CHAPTER-17 : State Structure and the Varna System in the Age of the Buddha

Ancient History of India
Short Notes or Revision Notes 

Second Urbanization in Ancient India

Dating and Markers:

  • 5th century BCE (Northern Black Polished Ware – NBPW) marks the start.
  • NBPW: high-quality, glossy pottery for the wealthy.

Urban Development:

  • Evidence of wooden palisades in Patna (pre-Maurya era).
  • Champa (near Bhagalpur) – “Vaniyagama” (settlement of merchants).
  • Specialized artisan centers (e.g., 500 potter shops in Saddalaputta, Vaishali).

Rise of Coinage:

  • 7th century BCE: Invention of stamped metal coins in Lydia (Asia Minor).
  • “Nishka” and “Satamana” in Vedic texts might be prestige metal objects, not true coins.

Population Growth:

  • By 300 BCE, significant urban populations:
    • Pataliputra: 270,000
    • Mathura: 60,000
    • Vidisha/Besnagar & Vaishali: 48,000 each
    • Kaushambi & Rajgir: 40,000 each
    • Ujjain: 38,000

Rural Economy

Iron Tools:

  • NBPW phase in Kaushambi reveals iron tools like axes, knives, etc.

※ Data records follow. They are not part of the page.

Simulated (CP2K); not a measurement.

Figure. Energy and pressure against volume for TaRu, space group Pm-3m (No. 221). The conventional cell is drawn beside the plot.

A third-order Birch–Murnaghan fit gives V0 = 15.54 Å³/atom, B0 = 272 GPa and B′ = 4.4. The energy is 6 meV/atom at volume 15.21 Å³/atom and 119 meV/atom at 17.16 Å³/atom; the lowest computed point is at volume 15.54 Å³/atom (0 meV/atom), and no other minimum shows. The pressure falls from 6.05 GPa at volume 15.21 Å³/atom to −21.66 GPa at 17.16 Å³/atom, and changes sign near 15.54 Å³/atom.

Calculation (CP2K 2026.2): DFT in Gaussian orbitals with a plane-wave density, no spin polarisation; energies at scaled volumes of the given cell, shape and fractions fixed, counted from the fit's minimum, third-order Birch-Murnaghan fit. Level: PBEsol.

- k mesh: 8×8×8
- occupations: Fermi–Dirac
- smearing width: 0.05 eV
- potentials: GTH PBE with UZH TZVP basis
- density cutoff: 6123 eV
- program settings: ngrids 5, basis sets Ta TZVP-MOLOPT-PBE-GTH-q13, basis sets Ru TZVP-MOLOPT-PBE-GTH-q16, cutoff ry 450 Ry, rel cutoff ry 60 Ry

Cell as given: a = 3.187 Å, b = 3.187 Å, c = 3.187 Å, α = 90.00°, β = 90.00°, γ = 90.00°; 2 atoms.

Village Types (Pali Texts):

  • Typical villages with various castes and communities (headed by bhojaka).
  • Suburban craft villages (e.g., carpenters near Varanasi).
  • Border villages at the edge of the countryside.

Taxes and Agriculture:

  • Peasants paid 1/6th produce as tax.
  • Rich peasants called gahapatis.
  • Large-scale paddy transplantation began around this period.

Administrative System in the Pre-Mauryan Era

Central Administration:

  • King held supreme power.
  • High officials (Mahamatras) assisted the king:
    • Ministers (Mantrins)
    • Commanders (Senanayakas)
    • Judges
    • Chief Accountants
    • Heads of Royal Harem
  • Ayuktas – Another class of officers with similar functions (in some states).


  • Vassakara: First minister who helped Ajatashatru conquer the Lichchhavi republic.
  • Chanakya: Helped the king of Koshala.

Local Administration:

  • Village headmen managed rural areas:
    • Originally tribal military leaders (Gramini)
    • Evolved into village heads (Gramabhojaka, Gramini, Gramika)
    • Bimbisara is said to have summoned 86,000 gramikas.

Army and Taxation:

  • Large professional armies emerged.
  • Example: Nanda army under Alexander’s invasion – 20,000 cavalry, 200,000 infantry, 2,000 chariots, 6,000 elephants.
  • Taxes:
    • Kshatriyas (warriors) and Brahmanas (priests) exempt.
    • Burden on peasants (Vaishyas/Grihapatis).
    • Bali (voluntary tribal payment) became mandatory tax collected by Balisadhakas.
    • Tolls collected by Shaulkikas/Shulkadhyakshas.

Decline of Assemblies:

  • Territorial kings abandoned Sabha and Samiti (old assemblies).
  • Replaced by Parishad – a smaller council consisting only of Brahmanas.

The Republican Experiment in Ancient India

Existence and Origins:

  • Republican system found in Indus basin or foothills of Himalayas.
  • Possibly remnants of Vedic tribes; some monarchies transitioned to republics.

Power Structure:

  • Tribal oligarchies held real power in republics.
  • Ruling class in Shakyas and Lichchhavis belonged to same clan and varna.
  • Membership criteria varied; some based on elephant supply.

Administrative Machinery:

  • Simple structure: raja, uparaja, senapati, bhandagarika.
  • Multiple hierarchical courts tried cases.

Differences from Monarchies:

  • Revenue claims made by tribal oligarchs in republics.
  • Each oligarch maintained own administration and army, unlike centralized monarchies.
  • Brahmanas had little influence in early republics.


  • Republican tradition weakened post-Maurya period.

Ancient India: Law, Society, and Economy (c. 600 BCE – 400 BCE)

Social Order & Legislation:

  • End of Tribal Law:Rise of the Dharmasutras (legal texts) marking the end of tribal law (no class distinction)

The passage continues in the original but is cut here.